Using the skeleton as the framework, the muscles were added one by one on top of the bones; while always checking my references. We used the insert mesh brush to insert a sphere onto the mesh to start a muscle group and then used the move tool to shape each muscle and shift it into place. Once the placement and general shape of the muscle was correct, we would use Dynamesh to connect it to the rest of the model. Once all the muscles were attached, we used the move tool and clay tubes tool to refine the shape of the muscles. As I refined the muscles, there were times when I could tell that there was something not quite right with the skeleton of the creature. When this happened, I would go back and adjust the skeleton in order to fix the problem.
During this process, it was important that the bones of the creature were not lost. There are areas of the creature that have little, if any, muscle covering the skeleton (such as a portion of the ribcage, the hips, etc), so it is important to keep these areas looking like bone rather than allowing them to fade away into the surrounding muscles.
Skin & Fur
The next step in the process was to add the fat, skin, wrinkles, and fur. I duplicated the current model and filled in the holes between the muscles and carefully softened and blurred the divisions between the muscle groups and removed brush strokes. This gives the illusion of fat on the animal; however, it is important not to completely lose the definition of the muscles beneath the skin. Once the general smoothing and refining of the model was complete, we began adding the wrinkles and skin folds. Wrinkles occur in areas that need additional skin to allow for movement such as joints (elbows, around the neck, etc). While looking at my reference, I carefully added the wrinkles; making sure they were not too even or symmetrical so that they would look natural.

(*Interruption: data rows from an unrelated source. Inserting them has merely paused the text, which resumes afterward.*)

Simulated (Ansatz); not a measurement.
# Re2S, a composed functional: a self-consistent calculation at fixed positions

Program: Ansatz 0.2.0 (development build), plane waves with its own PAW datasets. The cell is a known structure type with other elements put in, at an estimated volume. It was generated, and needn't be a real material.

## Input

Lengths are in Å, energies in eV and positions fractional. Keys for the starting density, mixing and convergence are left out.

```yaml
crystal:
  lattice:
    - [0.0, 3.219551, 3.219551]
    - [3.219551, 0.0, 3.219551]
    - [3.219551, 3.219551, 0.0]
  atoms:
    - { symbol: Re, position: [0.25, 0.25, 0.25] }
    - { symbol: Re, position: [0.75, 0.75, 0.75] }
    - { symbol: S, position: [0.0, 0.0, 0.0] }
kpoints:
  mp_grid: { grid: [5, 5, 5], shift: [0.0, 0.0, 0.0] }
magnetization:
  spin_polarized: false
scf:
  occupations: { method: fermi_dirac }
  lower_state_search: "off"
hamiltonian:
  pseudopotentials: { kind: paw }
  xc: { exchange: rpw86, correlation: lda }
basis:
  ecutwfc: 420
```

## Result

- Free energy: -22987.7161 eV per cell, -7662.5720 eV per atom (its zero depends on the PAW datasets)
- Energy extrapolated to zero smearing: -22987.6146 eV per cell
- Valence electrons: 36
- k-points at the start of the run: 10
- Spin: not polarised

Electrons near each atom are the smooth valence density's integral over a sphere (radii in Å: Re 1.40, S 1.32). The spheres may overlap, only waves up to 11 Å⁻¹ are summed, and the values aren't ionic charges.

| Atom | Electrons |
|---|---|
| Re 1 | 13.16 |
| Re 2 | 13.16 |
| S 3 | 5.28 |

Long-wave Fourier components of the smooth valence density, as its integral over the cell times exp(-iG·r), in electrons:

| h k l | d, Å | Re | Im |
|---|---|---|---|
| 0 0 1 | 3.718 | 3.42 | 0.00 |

Next, I blocked out where I wanted to place the fur by duplicating my model and pulling the geometry through the original model using the move brush and the snake hook brush. Checking the silhouette often, I continued to refine the fur volumes until I was happy with the general shape. Working in smaller clumps, I made several strokes with the clay tubes brush to show the direction of the fur. The trick was to create the illusion of fur without actually sculpting out each individual strand.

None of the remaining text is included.